Last month, I realized Twitter may be making me a bad friend. I was hiking with a guy named Matt, a buddy of mine since middle school, and we were talking about what was new in our lives because we hadn’t seen each other for seven months. Halfway up a path between a stream and a meadow, Matt complimented some recent stories I’d written. I began to panic.
Matt blogs about open data as part of his job at a Washington, D.C.-based non-profit, and I hadn’t read one of his posts since our last meeting. In fact, I hadn’t even read one of his tweets about his posts—or, it occurred to me, one of his tweets about anything. Matt’s not on Facebook, but he tweets often about articles he likes and riffs on government and baseball. I hadn’t paid attention to any of it.
“Thanks,” I said, in response to the compliment. Then I feigned interest in the surrounding mountains. “So, umm, what have you been up to at work?”
At about the same time social media exploded in popularity, critics began bashing it for ruining friendship. They’ve argued that clicking a button to “friend” someone encourages superficial connections, and pointed to studies that suggest people are getting ruder online. For the foreseeable future, however, social media is here to stay; criticizing its push toward social atomism won’t change that. So I, like many people I know, instead try to resist the “bowling alone” social media phenomenon by behaving in a way that acknowledges its connection to real life. I email or direct message my close friends to catch up. I tag them to songs we love. I text on their birthdays instead of writing some lame note on their Facebook walls. Others may be rude, I convince myself, but I’ve kept up on my good-friend manners.
“There’s a little bit of work out there on people seeing everything on Facebook and not having enough things to say to each other. Small talk’s actually very important for friendships.”

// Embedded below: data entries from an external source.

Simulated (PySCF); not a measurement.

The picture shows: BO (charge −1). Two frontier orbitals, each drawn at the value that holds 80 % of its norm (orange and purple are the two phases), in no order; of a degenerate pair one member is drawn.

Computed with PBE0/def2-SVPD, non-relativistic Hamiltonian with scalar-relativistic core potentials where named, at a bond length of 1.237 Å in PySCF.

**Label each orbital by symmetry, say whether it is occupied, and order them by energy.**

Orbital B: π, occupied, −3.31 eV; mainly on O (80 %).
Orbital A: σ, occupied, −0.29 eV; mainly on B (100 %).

Knowing nothing about Matt’s digital life kicked my self-righteous attitude in the pants, though. It felt like I had broken a contract I never realized we had. Between computers at work and at home and the iPhone in my pocket, I spend almost no waking hours not connected to the Internet. What excuse did I have not to check up on his online exploits?
It dawned on me that even if Facebook, Twitter, and company aren’t turning me into a meaner, more superficial friend, they may be changing friendships’ rules. Recently, a Pew survey showed that despite young adults’ near-constant phone monitoring, more than a third are told they don’t check their phones frequently enough. More than half keep their phone by their beds to make sure they don’t miss anything. As we pressure ourselves into becoming more and more connected, is the need to stay up-to-date with each other’s lives shifting from an obsession to an expectation? Is it my duty as a friend to read my friends’ tweets?
“THAT COULD ABSOLUTELY BE an expectation that got established in a relationship today,” says Daniel Post Senning, author of Manners in a Digital World. Senning is a member of the family of etiquette experts descended from Emily Post, a 20th-century manners master. I called him shortly after the hike to talk about how codes of behavior formed on social media bleed into our relationships in person. I was also secretly hoping to be reassured that my gaffe on the trail wasn’t too serious.
Whether or not such an expectation exists depends on the relationship’s dynamic, but that dynamic itself increasingly is shaped by our interactions online, according to Senning. Social media is changing our understanding of friendship, and the biggest milestone yet may come when perusing someone’s tweets or profile suddenly becomes synonymous with staying in touch: a point at which it no longer sounds selfish to demand your friends read your status updates. Instead, monitoring your friends’ social media accounts would be part of the basic behavioral definition of being a friend.
“It would no longer be, ‘Oh, I’m mad because you don’t read my Twitter feed,’” Senning says. “It would be, ‘I’m mad because you don’t pay attention to your friends.’”
“There used to be complaints that people always gave conditional replies to invites and never made the effort to have anyone back to their house, and those were very real etiquette faux pas,” Senning says. “Now, following someone online can be another way to show that person you care. The more and more important information shared online becomes, the more important our ability to navigate it and behave well in online spaces matters.”
Senning told me not to sweat my failure to follow Matt too much, though. New etiquette standards pop up at lightning speed in the digital world, and people find themselves in difficult situations all the time, he reassured me. Plus, we’re still not in the age when everyone should expect their entire social media output to be read. At least, not yet.
“I could see the pendulum swinging,” Senning says.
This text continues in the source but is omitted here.